NoSQL is Great, But You Still Need Indexes by Martin Farach-Colton.
From the post:
I’ve said it before, and, as is the nature of these things, I’ll almost certainly say it again: your database performance is only as good as your indexes.
That’s the grand thesis, so what does that mean? In any DB system — SQL, NoSQL, NewSQL, PostSQL, … — data gets ingested and organized. And the system answers queries. The pain point for most users is around the speed to answer queries. And the query speed (both latency and throughput, to be exact) depend on how the data is organized. In short: Good Indexes, Fast Queries; Poor Indexes, Slow Queries.
But building indexes is hard work, or at least it has been for the last several decades, because almost all indexing is done with B-trees. That’s true of commercial databases, of MySQL, and of most NoSQL solutions that do indexing. (The ones that don’t do indexing solve a very different problem and probably shouldn’t be confused with databases.)
It’s not true of TokuDB. We build Fractal Tree Indexes, which are much easier to maintain but can still answer queries quickly. So with TokuDB, it’s Fast Indexes, More Indexes, Fast Queries. TokuDB is usually thought of as a storage engine for MySQL and MariaDB. But it’s really a B-tree substitute, so we’re always on the lookout for systems where we can improving the indexing.
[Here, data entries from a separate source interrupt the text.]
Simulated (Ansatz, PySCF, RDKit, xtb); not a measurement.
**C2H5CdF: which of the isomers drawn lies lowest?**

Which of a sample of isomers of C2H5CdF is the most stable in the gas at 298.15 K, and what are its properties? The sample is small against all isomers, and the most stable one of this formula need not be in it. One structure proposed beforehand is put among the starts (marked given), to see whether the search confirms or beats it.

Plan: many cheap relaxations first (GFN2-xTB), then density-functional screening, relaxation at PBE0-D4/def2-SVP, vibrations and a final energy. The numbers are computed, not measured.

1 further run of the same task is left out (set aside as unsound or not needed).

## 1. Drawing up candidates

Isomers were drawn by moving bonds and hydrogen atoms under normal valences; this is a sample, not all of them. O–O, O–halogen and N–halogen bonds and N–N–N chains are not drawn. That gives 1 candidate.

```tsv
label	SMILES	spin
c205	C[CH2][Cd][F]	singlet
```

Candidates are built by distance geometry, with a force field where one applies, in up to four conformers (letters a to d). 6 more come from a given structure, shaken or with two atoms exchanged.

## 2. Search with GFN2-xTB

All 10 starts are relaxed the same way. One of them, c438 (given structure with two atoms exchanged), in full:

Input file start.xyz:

Enter MongoDB. MongoDB is beloved because it makes deployment fast. But when you peel away the layers, you get down to a B-tree, with all the performance headaches and workarounds that they necessitate.
That’s the theory, anyway. So we did some testing. We ripped out the part of MongoDB that takes care of secondary indices and plugged in TokuDB. We’ve posted the blogs before, but here they are again, the greatest hits of TokuDB+MongoDB: we show a 10x insertion performance, a 268x query performance, and a 532x (or 53,200% if you prefer) multikey index insertion performance. We also discussed covered indexes vs. clustered Fractal Tree Indexes.
Did somebody declare February 20th to be performance release day?
Did I miss that memo? 😉
Like every geek, I like faster. But, here’s my question:
Have there been any studies on the impact of faster systems on searching and decision making by users?
My assumption is the faster I get a non-responsive result from a search, the sooner I can improve it.
But that’s an assumption on my part.
Is that really true?